Perched more than 20 feet in the air atop the border fence between San Diego and Tijuana, Mexico, a Mexican lawmaker delivers a message to President Donald Trump.
“It’s completely unnecessary — and it’s absurd — to build a wall that costs $15 billion,” Braulio Guerra says in Spanish as a camera rolls. “Look, in these 8 meters, more or less 8, 10 meters, how simple it is to climb.”
The 2-minute video is the latest creative volley in the international drama unfolding over Trump’s signature campaign pledge: to build a wall at the border and make Mexico pay for it. The Mexican government repeatedly has refused. Trump also has issued executive orders that pave the way for a dramatic increase in deportations.
Guerra, a member of Mexican President Enrique Peña Nieto’s ruling political party, says in the video that he visited the border not just to slam Trump’s wall plan but also to talk with people being sent back to Mexico by the US Immigration and Naturalization Service.
The Mexican government, he says, must provide incentives to companies to hire people who are forced to return, as well as work with US officials “for the protection of our migrants in the United States.”
“It was easy to get up the wall, but there are many dangers for our people,” Guerra wrote in his tweet. “Human rights, principles and dignity are not negotiable.”
The lawmaker’s video, posted Thursday to Twitter, does not show Guerra climbing the barrier. Other photos show him atop the fence, which is closely flanked by a chain link fence, presumably making it easier to climb.
As he peers down at Pacific beaches on either side of the fence, Guerra harks back to what he views as a friendlier period of diplomacy.
“John F. Kennedy in his time spoke of an Alliance for Progress, in which the United States turned around to see Mexico and Latin America and cooperate with its development, with its economy, with its employment, to level the standards of quality of life, to be good neighbors and help each other,” he says.

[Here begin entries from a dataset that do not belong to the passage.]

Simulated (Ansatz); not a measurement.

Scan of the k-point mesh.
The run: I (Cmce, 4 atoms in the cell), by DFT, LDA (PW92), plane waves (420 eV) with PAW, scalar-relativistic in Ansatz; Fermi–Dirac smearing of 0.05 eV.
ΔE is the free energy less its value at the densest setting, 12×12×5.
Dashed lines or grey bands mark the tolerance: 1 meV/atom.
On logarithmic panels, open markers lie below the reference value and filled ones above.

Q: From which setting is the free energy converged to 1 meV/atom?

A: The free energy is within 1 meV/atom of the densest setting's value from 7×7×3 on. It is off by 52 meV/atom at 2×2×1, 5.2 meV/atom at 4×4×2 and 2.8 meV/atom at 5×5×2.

“This is to be able to improve the relationship and stop the migrant flow, and return to friendly relations that produce jobs, that translate into good economic terms and development for both countries.”
US Customs and Border Protection last week gave notice that it will soon start collecting proposals from companies that want to design and build “prototype wall structures.” A winning bidder is due to be announced in mid-April.
The US-Mexico border is approximately 2,000 miles long, running from San Diego to Brownsville, Texas.
Cost estimates for a wall range from $12 billion to $15 billion — a best guess by Senate Majority Leader Mitch McConnell — to a $21.6 billion option now under consideration by the Department of Homeland Security.
Homeland Security Secretary John Kelly has said under questioning from lawmakers who oppose walling off the entire border that the department might start by expanding fencing in certain areas, bolstered by technology and personnel.
Trump initially said he wanted to wall off the entire border, but has since said that 1,000 miles may do.
Social media sideshow
Guerra’s video caught the attention of social media users, though perhaps more for his stunt than his message.
“Ridiculous,” a few called him in Spanish.
“What a shame that a ‘representative’ of the Mexican people does these antics,” @josuemb tweeted.